Anyone who’s ordered a hero in Philadelphia knows that culture shock can start with a slip of the tongue.
Each year, throngs of out-of-towners come to Main Campus to realize diversity is not always marked by ethnic backgrounds or unfamiliar upbringings. It lives in the way people speak. People fall victim to the pitfalls of regional accents and dialects, those pesky communication barriers that remind college students that they are no longer home.
Claudio Salvucci, author of A Grammar of the Philadelphia Dialect and The Philadelphia Dialect Dictionary, devoted plenty of time in his post-bachelor’s degree life to tracking language patterns native to the regions in and around Philadelphia.
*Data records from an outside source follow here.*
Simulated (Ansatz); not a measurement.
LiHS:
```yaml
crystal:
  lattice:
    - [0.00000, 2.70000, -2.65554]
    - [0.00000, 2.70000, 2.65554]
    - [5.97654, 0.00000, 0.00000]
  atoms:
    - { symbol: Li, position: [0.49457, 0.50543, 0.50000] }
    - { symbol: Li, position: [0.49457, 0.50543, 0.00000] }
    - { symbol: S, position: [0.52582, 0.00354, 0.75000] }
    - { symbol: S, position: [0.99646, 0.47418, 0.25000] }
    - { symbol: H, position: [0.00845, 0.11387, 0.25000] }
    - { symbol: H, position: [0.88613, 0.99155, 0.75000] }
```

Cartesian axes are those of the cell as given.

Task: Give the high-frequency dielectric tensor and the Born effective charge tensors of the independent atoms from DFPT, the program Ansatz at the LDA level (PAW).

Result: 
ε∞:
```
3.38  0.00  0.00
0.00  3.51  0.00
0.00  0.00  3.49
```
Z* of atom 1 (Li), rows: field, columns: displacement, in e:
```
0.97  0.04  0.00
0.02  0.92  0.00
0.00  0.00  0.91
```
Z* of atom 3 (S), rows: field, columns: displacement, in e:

“You won’t find a city that speaks exactly like Philadelphia,” Salvucci said. “The pattern of features does not happen anywhere else.”
Salvucci’s research made him a self-taught scholar of the specific vowel mixtures that are prevalent in the Philadelphia region.
“Any word with the ‘ow’ sound, pronounced like ‘how,’ comes out like ‘awohl,'” Salvucci said. “It’s a very pinched, kind of nasal sound, almost like an ‘L.’ Rudy Giuliani does this kind of ‘L.’ It’s in words like ‘balance’ and ‘bounce’ – they come out sounding almost exactly the same.”
Similarly, Salvucci describes the regional long “o” as something that “sounds sort of British.” Speaking less technically, he transcribes the Philadelphia “oh” sound as an “eh-oo,” mixed into one syllable, like when a Philadelphian says “I’m proud of my heohme.”
Salvucci also noted his findings on the “er” sound found in words like “ferry.”
“The ferry gets changed to furry,” Salvucci said. “Words with ‘erry/urry’ endings converge to form a whole class of words merged together.”
Philadelphia has its own unique collection of words and phrases as well – perhaps most famous being “hoagie.”
“It seems to be a word from Philadelphia . . . coined in Philly,” Salvucci said. “Nobody is exactly sure where it comes from. It might come from ‘Hog Island’ or ‘hog’ in general, you know, ‘you’re a hog when you eat it.'”
Dialects and accents can color a region, claiming its residents and adding distinction to their collective identity. But upholding this identity can put an area’s denizens on the defensive. Regional dialect can be as much a source of town pride as a local baseball team.
So what happens when a hoagie-hungry Philadelphian and a hero-loving New Yorker order at the same venue?
Paul Garrett, an assistant professor of anthropology at Temple, is well-informed on the psychology behind individual diction choices.
“The way we speak is an absolutely essential part of who we are,” Garrett said. “It gives us a powerful sense of belonging with those who speak like us, and an equally powerful sense of difference from those who don’t.”
Garrett said a person who identifies strongly with his or her place of origin and takes a lot of pride in it will use the local accent as a way of declaring that.
“Some people even exaggerate it, really play it up,” he said. “Meanwhile, someone who grows up right next door may have a very different orientation, and may not feel such an attachment to the area and the people who live there.”
It’s the latter for sophomore political science major Philip Holmes, who says “soda” rather than “pop.”
“I actually, personally, rebel against Pittsburgh [and] Pittsburghians,” Holmes said. “I was born and raised there, but I hate it.”
On the opposite side of the spectrum, plenty of Temple students take new speech encounters as a chance to defend their linguistic identities.
“There was this guy, his name was Nate and he was from Chicago, and he dated my sister,” sophomore history major Nicholas Cummins said. “We would get into heated arguments about couches versus sofas, and shoes and sneakers, and pop and soda, and all that really ridiculous stuff.”
It comes as a bit of a shock to some students when they first realize exactly how distinct their own style of talking is.
“We have to take a class called English Diction,” said senior vocal performance major Meg Stoltz. “As a freshman I walked into the class and [my professor] had each of us say our names, and he immediately pinpointed, ‘Oh, you’re from the Northern Virginia-D.C. area. There were times in that class where I would find that I would think I was saying a word a certain way and I really wasn’t. So, I discovered I actually did have somewhat of an accent.”
These little mine-holes in the English language are accented by the college experience. However, differences in culture and talk alike can be used as something to strengthen, not break relationships.
“For a lot of people, situations like these are when they first realize that they have a strong regional accent, or that not everyone uses the same words that they use to refer to common, everyday things,” Garrett said. “Sorting through all of that is a sort of bonding experience. For the most part, it’s a positive thing. After all, teasing and arguing are signs of affection – they’re things you do with friends.”